The unremitting economic crunch has trickled through to the more resilient exclusive markets like Cape Town’s Camps Bay, where changing buyer appetites have precipitated a notable market shift and sales volumes are down, but property values have shown enormous growth.
Edith Marsh, veteran Area Specialist for Lew Geffen Sotheby’s International Realty says: “We have definitely noticed changes in the market during the past eight months especially, with luxury properties at the top end taking a little longer to sell while we can’t meet demand for entry level homes under R10 million.”
Marsh’s colleague in Camps Bay, Erica de Kock, says that currently the most sought after properties are “fixer-uppers”.
“These homes are sometimes renovated but more often demolished and rebuilt. The problem for prospective buyers is there are comparatively few original houses remaining in Camps Bay”.
“We also field regular enquiries for vacant plots but these are an even rarer commodity, and entry level apartments in older blocks for which many buyers are willing to pay cash are now also bordering on extinct.”
However, one aspect the slump hasn’t affected is the strident growth in property values, with average house prices in the suburb increasing by a whopping 27% between 2015 and 2016, from R12.5m to R15.9m.
This according to Marsh, who says: “This tops the exponential growth Camps Bay enjoyed between 2010 and 2015 when the average house price escalated nominally by 15% year-on-year over six years, from just under R6.5m to R12.5m in 2015, tripling the growth seen between 2005 and 2010″.
“However, in terms of volume, the market peaked in 2014 with a record number of sales since the last property boom almost a decade ago in 2007. At the peak the average house and apartment sale prices spiked from a 2010 low of R6.5m to R9.88m and R5.7m to R6.12m respectively.”
Marsh says that an analysis of Propstats data reveals that apartments fared even better during 2016 with the average sale price leaping by almost 47% in just one year from R6.95m in 2015 to R10.2m last year.
“This surge can largely be attributed to two main factors: the sale of several luxury apartments in recent developments as well as the growing gap between supply and demand in a suburb where sectional title homes only account for 33% of the property landscape.”
Marsh points out that Camps Bay’s market performance in 2016 was considerably better than the average house price inflation across the broader Atlantic Seaboard.
“The average sale price of houses increased by 15.4%, from R12.65m in 2015 to R14.6m in 2016 and the average apartment price of R5.3m in 2015 rose by only 4% to R5.56m in 2016.”
Lew Geffen, Chairman of Lew Geffen Sotheby’s International Realty, says another market shift last year was the change in the time properties spent on the market, especially homes in the entry and middle brackets.
“Between 2014 and 2015, there was very little change in the time it took to sell properties, with houses and apartments remaining on the market for around 155 and 182 days respectively during both years”.

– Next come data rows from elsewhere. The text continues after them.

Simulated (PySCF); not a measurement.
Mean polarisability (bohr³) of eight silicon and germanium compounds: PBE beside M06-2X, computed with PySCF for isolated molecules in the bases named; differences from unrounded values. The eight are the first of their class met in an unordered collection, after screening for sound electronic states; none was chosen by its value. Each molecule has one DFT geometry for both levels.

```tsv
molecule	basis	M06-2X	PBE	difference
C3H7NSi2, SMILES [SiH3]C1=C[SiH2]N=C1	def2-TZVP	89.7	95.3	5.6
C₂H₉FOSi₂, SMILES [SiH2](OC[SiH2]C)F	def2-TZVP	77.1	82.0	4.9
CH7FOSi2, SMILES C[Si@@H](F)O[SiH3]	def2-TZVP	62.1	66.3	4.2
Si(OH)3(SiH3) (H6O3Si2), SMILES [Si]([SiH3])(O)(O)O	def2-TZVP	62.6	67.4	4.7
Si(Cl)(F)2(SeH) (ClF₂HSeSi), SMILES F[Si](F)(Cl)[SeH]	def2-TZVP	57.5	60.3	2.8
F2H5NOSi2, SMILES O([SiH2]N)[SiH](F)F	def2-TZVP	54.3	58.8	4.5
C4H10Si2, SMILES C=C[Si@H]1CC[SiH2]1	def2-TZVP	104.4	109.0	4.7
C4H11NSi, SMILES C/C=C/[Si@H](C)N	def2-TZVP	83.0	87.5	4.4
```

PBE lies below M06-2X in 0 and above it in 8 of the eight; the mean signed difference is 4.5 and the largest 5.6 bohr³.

“However, there was a marked difference last year with the average for houses being 130 days on the market and, on average, flats sold within 113 days. Most notable is that, almost without exception, both apartments and houses priced under R10m sold within a month, and some even in a matter of days.”
Geffen adds that during the previous two years it wasn’t uncommon for homes in this price band to remain on the market for six months or longer.
De Kock concludes: “Investors are undoubtedly more cautious at the moment but the Camps Bay market is still very active in terms of interest and queries”.
“During December our office was inundated with requests for evaluations as well as a steady stream of walk-ins, many of whom were international visitors to the city.”